It's far more valuable to have a place where you can find less popular, harder to find items than to have yet another place full of the popular stuff. That's not to say libraries shouldn't have popular stuff but that they should have a bias towards other things. If you want to read Orson Scott Card, you can find his stuff easily, not so much so for the stuff they're culling.

There are different types of libraries. At one extreme, we have archives, with an explicit goal of having a copy of every book and never throwing anything out; in the middle we have research libraries; and at the other extreme we have community public libraries, with a goal of bringing written material to the masses in whatever form the masses are going to consume it.

It's absolutely valuable to have a place to find obscure books... but a community public library isn't that place, and isn't intended to be that place.

It's absolutely valuable to have a place to find obscure books... but a community public library isn't that place, and isn't intended to be that place.

The Making of the Atomic Bomb is a classic, award-winning and relevant book. It's exactly the sort of thing a good community library should have, even if it circulates less than Danielle Steel. There is a big difference between what's important and what's popular.

Those Danielle Steel might provide some entertainment and comfort to people (nothing wrong with that). But The Making of the Atomic Bomb could launch a career or a movement, and possibly even -- we can only hope -- save the planet from destruction.

Truly obscure and unimportant books should of course be culled from circulation in a small community library. Their place is in research libraries, etc. But community libraries serve many purposes, the most important of which, in my mind, is to educate and facilitate discovery and personal growth.

Sometimes you have to give people what they don't know they need yet, not just what they think they want right now.

“A library outranks any other one thing a community can do to benefit its people. It is a never failing spring in the desert.” -- Andrew Carnegie

I don't think he was talking about romance novels.

But there's a arbitrary decision being made here. We don't know what this guy didn't decide to save. I don't necessarily agree that an algorithm is good, but there does need to be a systemic approach, otherwise you have a reflection of what one individual thinks is important and that's no better.
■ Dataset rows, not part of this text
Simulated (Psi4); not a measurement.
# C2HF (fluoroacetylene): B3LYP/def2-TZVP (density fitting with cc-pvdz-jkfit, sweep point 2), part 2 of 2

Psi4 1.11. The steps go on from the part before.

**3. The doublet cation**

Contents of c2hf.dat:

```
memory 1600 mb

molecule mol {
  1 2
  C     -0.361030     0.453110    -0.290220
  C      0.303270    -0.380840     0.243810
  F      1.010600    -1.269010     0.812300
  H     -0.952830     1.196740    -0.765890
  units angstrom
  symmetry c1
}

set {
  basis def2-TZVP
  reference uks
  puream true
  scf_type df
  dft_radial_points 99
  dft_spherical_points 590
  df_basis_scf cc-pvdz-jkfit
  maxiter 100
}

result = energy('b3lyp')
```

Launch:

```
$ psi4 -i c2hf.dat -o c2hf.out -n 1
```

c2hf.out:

In your model, how do you expect anyone without a current academic affiliation to get hold of obscure books?

(Interlibrary loan is a significant partial answer here, but as soon as you take ILL into your model you realize that you want to curate the set of all books owned by all libraries collectively. If you locally optimize each library individually then you get too many copies of the common books and too few of the others.)

Optimization of all libraries is a losing battle. Better have lots of well used libraries, which then have budgets for larger collections and more collaboration. Part of a well used library is community support and a collection that serves the communities needs. This leads to bigger budgets, and so on.

A public library is there to serve its community. Participating in ILL is part of that mission, so reciprocating is also necessary. But the library has to optimize for its customers first and others second.

Interlibrary Loan aside, if you live anywhere near a university with an academic library, you can usually buy a membership even if you aren't otherwise affiliated with the university. Locally, I know both UNC and Duke offer programs of that nature. I have previously kept up a UNC library card so I can use their math/CS library. Which reminds me, I should probably go renew that... I haven't been over there in a while.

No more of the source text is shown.